Case in point: on his final Chili Peppers tour before he hung up his headphones earlier this year, Rat may have referred to his surfing knowledge in finding a solution for a vocal mic that was shocking the lips of anyone who got close to testing it. Analyzing every potential source for the stray electrical charge, Rat isolated the problem to the brand new rubberized layer of stage covering material that had been rolled out for the tour. Straight from the factory, it was electrostatically charged and nothing could tame it in the short period of time they had before launch. Ever the scientist, Rat requested bottles of water and salt from catering, and after mixing them asked that the salt water be poured underneath the stage covering to form a conductive liquid layer that eliminated the charge.

This daily problem-solving and a constant search for efficiencies that prevent trouble in the first place has led Rat to develop a countless array of original technical innovations over the years. Some of these have been released as professional audio products, such as the EAW MicroWedge that arrived on the market in 2009. Others have found their way into the hands of audio practitioners through the Sound Tools division of Rat Sound. Nearly 20 years ago, seeing the potential to help other sound practitioners in their battles with the laws of physics, Rat debuted the XLR Sniffer/Sender Cable Tester, the first of his specialized, practical devices to be released into the wilds of audio applications everywhere.

The result of some tedious line-checking issues occurring on a late ’90s Rage Against the Machine tour and a patented circuit design engineered by Rat, the XLR Sniffer/Sender was the first in a succession of devices that systematically address and solve a clutch of audio problems. As evinced by the Sound Tools Sniffer/Sender line’s expansion to tackle the most common connectivity problems, the Sound Tools series is informed by real-world troubleshooting needs. And the manufacturing also bears the hallmarks of road warrior use, with finely machined aluminum casings noticeably motivated by a touring engineer’s quest for indestructible, works-every-time performance.

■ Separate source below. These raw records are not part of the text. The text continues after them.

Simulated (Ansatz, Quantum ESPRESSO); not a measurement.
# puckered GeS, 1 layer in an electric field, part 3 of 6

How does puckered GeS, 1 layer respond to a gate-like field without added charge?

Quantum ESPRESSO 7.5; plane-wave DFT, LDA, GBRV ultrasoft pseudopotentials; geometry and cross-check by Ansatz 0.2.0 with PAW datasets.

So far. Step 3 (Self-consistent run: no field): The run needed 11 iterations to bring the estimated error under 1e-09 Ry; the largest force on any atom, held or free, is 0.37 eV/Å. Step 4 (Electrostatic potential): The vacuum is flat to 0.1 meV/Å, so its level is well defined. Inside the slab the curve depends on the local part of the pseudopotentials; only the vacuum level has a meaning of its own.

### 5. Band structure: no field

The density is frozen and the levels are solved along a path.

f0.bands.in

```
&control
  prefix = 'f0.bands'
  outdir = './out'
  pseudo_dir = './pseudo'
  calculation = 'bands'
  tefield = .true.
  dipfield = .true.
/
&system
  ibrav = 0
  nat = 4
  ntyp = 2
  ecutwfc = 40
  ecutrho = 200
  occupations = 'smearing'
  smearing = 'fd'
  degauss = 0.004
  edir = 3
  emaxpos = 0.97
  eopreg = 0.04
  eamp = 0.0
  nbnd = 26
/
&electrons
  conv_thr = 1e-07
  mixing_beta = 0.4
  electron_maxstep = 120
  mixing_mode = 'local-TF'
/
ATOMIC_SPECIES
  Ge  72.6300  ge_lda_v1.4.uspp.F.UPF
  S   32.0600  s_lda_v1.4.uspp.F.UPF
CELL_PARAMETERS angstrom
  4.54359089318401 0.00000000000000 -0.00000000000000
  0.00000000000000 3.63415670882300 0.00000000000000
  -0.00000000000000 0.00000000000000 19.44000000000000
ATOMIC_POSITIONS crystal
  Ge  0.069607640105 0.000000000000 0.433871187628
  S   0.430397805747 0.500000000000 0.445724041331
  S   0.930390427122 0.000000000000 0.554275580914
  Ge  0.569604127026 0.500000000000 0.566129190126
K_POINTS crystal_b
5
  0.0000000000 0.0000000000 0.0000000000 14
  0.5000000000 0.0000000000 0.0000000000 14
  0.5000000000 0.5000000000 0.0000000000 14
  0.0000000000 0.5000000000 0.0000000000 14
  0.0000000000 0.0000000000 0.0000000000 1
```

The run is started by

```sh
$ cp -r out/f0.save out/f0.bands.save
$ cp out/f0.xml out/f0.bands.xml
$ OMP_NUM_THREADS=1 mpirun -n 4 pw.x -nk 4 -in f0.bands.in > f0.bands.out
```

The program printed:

“For us it’s about making products that are useful and reliable, and that’s why we use aluminum,” Rat explained. “We’ve had nothing but problems with other manufacturers’ products made of steel. They chip and rust, which causes issues over time.”

It was roadworthiness that also inspired Rat’s development of the Sound Tools SuperCAT and SuperCAT Lite specialized category cables. Seeing far too many data cables destroyed after one-time use in the festival environment, Rat sought out to build a category cable that could be buried and pulled up for future shows. The goal was to bring the durability and coilability of audio cables to high-quality category cables, improving not only their ruggedness but also the audio delivery capabilities with improved isolation within the cable itself. To realize this vision, Rat took a detour while on the road with the Chili Peppers in Germany, bringing his design ideas to a cable manufacturer that Rat Sound had worked with in the past.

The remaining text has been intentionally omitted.